As a female university student in the UK, conversations with my fellow female students revealed that whilst the Sarah Everard case was both horrifying and terrifying; it was unfortunately not surprising.
The figure 97% – the number of women who experience sexual harassment in their lifetime – neither seems shocking given the pervasive problem of rape culture and the diminishment of female trauma within society; perhaps epitomised by the very recent release of Bill Crosby.
In more recent years, conversations surrounding sexual violence, street harassment and the safety of women, non-binary people and female-presenting people in public spaces have been forced to the fore. This was particularly the case following the rape and murder of Sarah Everard in March 2021 by a member of the Metropolitan Police, after which it was announced that public street harassment could be criminalised in England and Wales under new plans to tackle violence against women and girls (VAWG).
The campaign Everyone’s Invited, which was founded in June 2020, aims to provide a safe platform for survivors of sexual violence and harassment to share their stories in order to provide a ‘sense of relief, catharsis and empowerment’, as well as a community of hope.
Everyone’s Invited defines rape culture as the existence of: ‘attitudes, behaviours and beliefs in society having the effect of normalising and trivialising sexual violence.’ This culture includes misogyny, rape jokes, slut-shaming, victimisation, sexual harassment, street harassment, sexual abuse online and sexual coercion and results in the routine degradation of women that opens up a channel for the occurrence of more ‘serious’ cases of sexual assault and rape.
As a way of ‘reclaiming’ the streets and taking a stand against everyday acts of misogyny and harassment, powerful youth-led organisations have been mobilising on social media – just like Everyone’s Invited.
Chalk Back is an international movement committed to ending gender-based street harassment through utilising public chalk art, street murals, digital media and education. They aim to raise awareness and denormalise catcalling worldwide by providing a stage for victims to share their stories through documenting accounts of street harassment in the location where they occurred via posts on social media. Through their Instagram accounts named @catcallsoflocation, Chalk Back reveals the prevalence of street harassment across 6 continents, 9 countries and 150 cities.

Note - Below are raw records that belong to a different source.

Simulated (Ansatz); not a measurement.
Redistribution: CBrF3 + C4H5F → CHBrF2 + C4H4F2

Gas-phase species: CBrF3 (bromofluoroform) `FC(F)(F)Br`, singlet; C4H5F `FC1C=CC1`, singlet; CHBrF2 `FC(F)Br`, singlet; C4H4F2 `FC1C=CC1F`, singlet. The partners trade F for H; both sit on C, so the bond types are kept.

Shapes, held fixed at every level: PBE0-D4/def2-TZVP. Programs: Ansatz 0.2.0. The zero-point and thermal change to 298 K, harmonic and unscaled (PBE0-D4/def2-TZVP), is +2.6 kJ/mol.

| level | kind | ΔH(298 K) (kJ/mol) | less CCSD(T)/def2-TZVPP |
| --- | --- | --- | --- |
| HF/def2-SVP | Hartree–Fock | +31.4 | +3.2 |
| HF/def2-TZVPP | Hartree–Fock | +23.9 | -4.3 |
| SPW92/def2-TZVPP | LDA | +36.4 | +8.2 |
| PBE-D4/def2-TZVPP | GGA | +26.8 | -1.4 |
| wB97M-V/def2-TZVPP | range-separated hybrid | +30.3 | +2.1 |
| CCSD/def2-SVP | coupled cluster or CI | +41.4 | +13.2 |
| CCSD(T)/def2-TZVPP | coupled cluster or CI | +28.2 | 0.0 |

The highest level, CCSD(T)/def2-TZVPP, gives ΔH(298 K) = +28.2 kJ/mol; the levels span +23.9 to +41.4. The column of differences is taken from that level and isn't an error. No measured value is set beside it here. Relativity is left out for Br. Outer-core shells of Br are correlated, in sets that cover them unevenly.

As a student at the University of Edinburgh, I became aware of such organisations through the Instagram account @catcallsofedi which is closely affiliated with Edinburgh University students. This account, which takes inspiration from @catcallsofnyc and @chalkbackorg, documents women, non-binary people’s and female-presenting people’s experiences of catcalling across the city of Edinburgh. Their statistics show that the demographic which makes up the biggest following on their account is women between the ages of 18 and 24. I’m 22, and I can’t remember a time when being cat-called in the street wasn’t a common part of my reality.
The most recent example was a group of men circling around in their car shouting, “Do you want to have sex?” as I was out on a walk with a friend. It happened in broad daylight and no one else batted an eyelid, as if it just blended into the mundane background of life. From everyday instances such as these, to witnessing friends harassed by drunk men when walking home alone at night, I reached out to the founders of @catcallsofedi, Lisa Gmerek and Sylke van Duijnen, to explain why such organisations are so vital, now more than ever.
“Street harassment happens so frequently that society considers it normal or even complimentary,” they say. “With our platform, we hope to raise awareness and change this mindset: street harassment is never a compliment. It is offensive, degrading and intimidating.
“On our Instagram page, those affected by street harassment can be heard and seen. It assures them that their experiences are valid and they are not alone. We hope to educate the next generation on the topic in order to prevent street harassment in the future.”
These organisations are crucial in exposing how normalised street harassment has become within our society. Through educating people on the relentless and everyday occurrences of street harassment, platforms like Chalk Back allow people to better understand how incidents of catcalling inform a culture of misogyny in which more extreme cases of sexual harassment are excused.
‘Uncomfortable’, ’embarrassed’ and ‘scared’ are the three words that perhaps best encapsulate experiences of street harassment. They certainly do to me. Uncomfortable at having my bodily autonomy so publicly breached, embarrassed as if it’s somehow my own fault, and scared because they are never just words, but reminders of the violent actions that can often follow.
Until instances of street harassment are no longer a common part of my reality – and the reality of women everywhere – powerful youth-led organisations like Chalk Back won’t just be cathartic or empowering. They will be vital.